When it comes to borrowing money to finance the purchase of a house or any other investment project, amortization constitutes an essential element in making the right decision. When purchasing real estate, this is referred to as mortgage amortization.

So, what do we mean by mortgage amortization? What is the maximum term you can get? How is it calculated? This is what we will discuss in this article.

What is mortgage amortization?

Mortgage amortization refers to the distribution of your mortgage interest and principal payments over several years. Its payment is made in equal amounts to your creditor at the end of a pre-determined period of time, which is usually one month. A monthly payment, including interest on the loan and a portion of the principal, is therefore reimbursed to the bank that financed the purchase of the property over the entire duration of the amortization of the mortgage.

The length of the term depends mainly on the initial amount of money put down for the purchase of the property. This amount must cover, at a minimum, a portion of 5% of the value at which the property is contracted. In addition, any down payment that covers less than 20% of the total price of a property cannot qualify for a loan of more than 25 years.

Mortgages with a down payment of less than 20% are considered by financing agencies to be of high risk. This risk must be covered by mortgage insurance, also known as CMHC mortgage loan insurance. The insurance premium you pay is designed to protect your creditor in the event of payment difficulties. Because of the relatively high risk of default in the case of an initial contribution of less than 20%, the creditor requires insurance to ensure repayment within a limited period of time not exceeding 25 years.

The maximum amortization period depends on your initial down payment

What is the maximum amortization period for a mortgage?

On 9 July 2012, the Department of Finance limited the maximum mortgage amortization period that CMHC can provide to 25 years. That, and with insurance compulsory for any mortgage with a down payment of less than 20%, means the maximum amortization period for an insured mortgage is 25 years.

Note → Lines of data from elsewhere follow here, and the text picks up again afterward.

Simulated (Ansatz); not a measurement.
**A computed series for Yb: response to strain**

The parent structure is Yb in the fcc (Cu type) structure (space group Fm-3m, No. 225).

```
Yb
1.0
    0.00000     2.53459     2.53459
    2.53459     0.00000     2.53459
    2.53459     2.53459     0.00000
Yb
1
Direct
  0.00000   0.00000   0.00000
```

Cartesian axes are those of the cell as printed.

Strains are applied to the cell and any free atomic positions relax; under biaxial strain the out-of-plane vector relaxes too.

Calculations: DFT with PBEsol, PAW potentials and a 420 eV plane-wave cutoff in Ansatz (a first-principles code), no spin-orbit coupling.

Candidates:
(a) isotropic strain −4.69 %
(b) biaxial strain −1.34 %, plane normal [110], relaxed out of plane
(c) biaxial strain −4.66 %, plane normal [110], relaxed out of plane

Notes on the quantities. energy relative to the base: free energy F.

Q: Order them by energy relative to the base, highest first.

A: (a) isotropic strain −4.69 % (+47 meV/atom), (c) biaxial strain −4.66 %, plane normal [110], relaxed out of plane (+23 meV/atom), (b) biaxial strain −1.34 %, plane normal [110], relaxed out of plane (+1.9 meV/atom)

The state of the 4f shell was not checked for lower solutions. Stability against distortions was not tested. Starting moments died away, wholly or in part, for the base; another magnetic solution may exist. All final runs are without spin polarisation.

If, however, the initial contribution — or down payment — covers 20% or more of the property price, CMHC insurance is no longer required and, as a result, you will benefit from a longer maximum mortgage amortization period. This can be set at up to 30 years with most financial institutions.

If your mortgage amortization period is set at more than 25 years, you have the option to shorten it. This is possible essentially through the renegotiation of the terms of your contract, a privilege that most creditors offer to their customers. This option will therefore allow you to negotiate, in agreement with your bank, a shorter mortgage amortization period against both the payment of a higher monthly payment and the payment of a lump sum to pay off your loan.

A long or short amortization period: which is best?

It can sometimes be difficult to make a decision between a long-term mortgage amortization and a short-term one. However, it's mostly a matter of how much you're willing to pay at the end of each month, and how many months and years you want to spread your mortgage amortization over.

To help you understand this, let's look at the mortgage amortization table below:

 Scenario A  Scenario B Difference
Loan amount$350,000$350,000 -
Amortization period20 years30 years10 years
Annual interest rate3.5%3.5% -
Monthly payment$2,029$1,571 $458
Total interest paid$137,166$215,796$78,630


So which mortgage amortization period should you choose?

The advantages of a short amortization period

It's simple math: the shorter the amortization period of your mortgage, the higher the monthly payment and the less interest you pay. In the chart above, you can see that amortizing the $350,000 mortgage over 20 years would cost $78,630 less in interest charges compared to amortizing it over 30 years.

Short-term amortization is preferred primarily due to:

  • Lower interest;
  • Faster mortgage repayment;
  • The possibility of contributing as little as 5% of the value of the property as an initial contribution.

Which mortgage amortization period should you choose?

The benefits of long-term amortization

The main advantage of spreading a mortgage over a longer period is that it allows for lower monthly repayments, which may be suitable for households with a limited monthly budget or those that are involved in other real estate projects.

Alternatively, experienced investors may decide to spread the loan over a longer period of time and invest the difference in monthly payments - $458 in this case - in more profitable activities when the interest rate differential allows.

Example of how to calculate the amortization of a mortgage

To calculate the mortgage amortization, three essential elements are taken into consideration: the amount of the loan, the term of the loan and the annual interest rate.

You can draw up your own mortgage amortization table for any loan in just a few minutes using an Excel table or one of the calculators available online.

To better understand how to calculate this, let's take a look at the following example with the same data from Scenario A in the previous table:

  • Amount borrowed: $350,000
  • Annual interest rate: 3.5%
  • Mortgage amortization period: 20 years
  • Monthly repayment: $2,029

How to calculate the amortization?

The monthly repayment is calculated according to the following formula:

  1. First, the annual interest rate must be converted into a periodic rate. Since there are 12 monthly repayments in a year, let's divide it as follows: 3.5% ÷ 12 = 0.29%.
  2. Then, you have to multiply the balance due by this rate: $350,000 x 0.29% = $1,015 in interest.
  3. Of your monthly repayment, that's $1,014 in principal you're paying back: $2,029 - $1,015 = $1,014.

These last two steps must then be repeated for each monthly instalment, each time subtracting the principal repaid from the remaining loan balance. For example, your second monthly payment would be calculated as follows:

  1. $350,000 - $1,014 = a remaining balance of $348,986
  2. $348,986 x 0.29% = $1,012.06 in interest
  3. $2,029 - $1,012.06 = $1016.94 in principal repaid

And for your third monthly payment:

  1. $348,986 - $1,016.94 = a remaining balance of $347,969.06
  2. $347,969.06 x 0.29% = $1,009.11 in interest
  3. $2,029 - $1,009.11 = $1,019.89 in principal repaid

And so on…

Note: for the purposes of this example, we have rounded up the value of the periodic rate and monthly repayments. It is important, however, to do this calculation using the whole value of each component to achieve a fair and realistic result.